How can we find the integral of \(\cos^{2}x\)?

Below is the solution.

\[\int \cos^{2}x \, dx\]

Use Pythagorean Identities: \(\cos^{2}x=\frac{1}{2}+\frac{\cos{2x}}{2}\).

\[\int \frac{1}{2}+\frac{\cos{2x}}{2} \, dx\]

Use Sum Rule: \(\int f(x)+g(x) \, dx=\int f(x) \, dx+\int g(x) \, dx\).

\[\int \frac{1}{2} \, dx+\int \frac{\cos{2x}}{2} \, dx\]

Use this rule: \(\int a \, dx=ax+C\).

\[\frac{x}{2}+\int \frac{\cos{2x}}{2} \, dx\]

Use Constant Factor Rule: \(\int cf(x) \, dx=c\int f(x) \, dx\).

\[\frac{x}{2}+\frac{1}{2}\int \cos{2x} \, dx\]

Use Integration by Substitution on \(\int \cos{2x} \, dx\).

Let \(u=2x\), \(du=2 \, dx\), then \(dx=\frac{1}{2} \, du\)

Using \(u\) and \(du\) above, rewrite \(\int \cos{2x} \, dx\).

\[\int \frac{\cos{u}}{2} \, du\]

Use Constant Factor Rule: \(\int cf(x) \, dx=c\int f(x) \, dx\).
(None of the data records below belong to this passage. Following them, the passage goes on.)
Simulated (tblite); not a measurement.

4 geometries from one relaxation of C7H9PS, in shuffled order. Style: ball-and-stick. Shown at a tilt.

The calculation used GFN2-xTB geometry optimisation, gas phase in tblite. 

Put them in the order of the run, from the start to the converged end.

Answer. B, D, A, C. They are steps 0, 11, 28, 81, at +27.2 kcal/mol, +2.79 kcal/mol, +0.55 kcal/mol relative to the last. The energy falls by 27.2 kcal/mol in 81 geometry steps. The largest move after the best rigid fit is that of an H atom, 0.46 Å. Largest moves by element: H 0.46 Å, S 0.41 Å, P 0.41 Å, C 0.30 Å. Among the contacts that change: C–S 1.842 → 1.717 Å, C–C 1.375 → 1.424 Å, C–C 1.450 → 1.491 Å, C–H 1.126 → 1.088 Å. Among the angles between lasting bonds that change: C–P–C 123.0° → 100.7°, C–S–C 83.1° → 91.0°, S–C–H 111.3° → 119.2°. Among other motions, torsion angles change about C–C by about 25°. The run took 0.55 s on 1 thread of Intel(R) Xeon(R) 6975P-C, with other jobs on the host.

\[\frac{1}{2}\int \cos{u} \, du\]

Use Trigonometric Integration: the integral of \(\cos{u}\) is \(\sin{u}\).

\[\frac{\sin{u}}{2}\]

Substitute \(u=2x\) back into the original integral.

\[\frac{\sin{2x}}{2}\]

Rewrite the integral with the completed substitution.

\[\frac{x}{2}+\frac{\sin{2x}}{4}\]

Add constant.

\[\frac{x}{2}+\frac{\sin{2x}}{4}+C\]

Done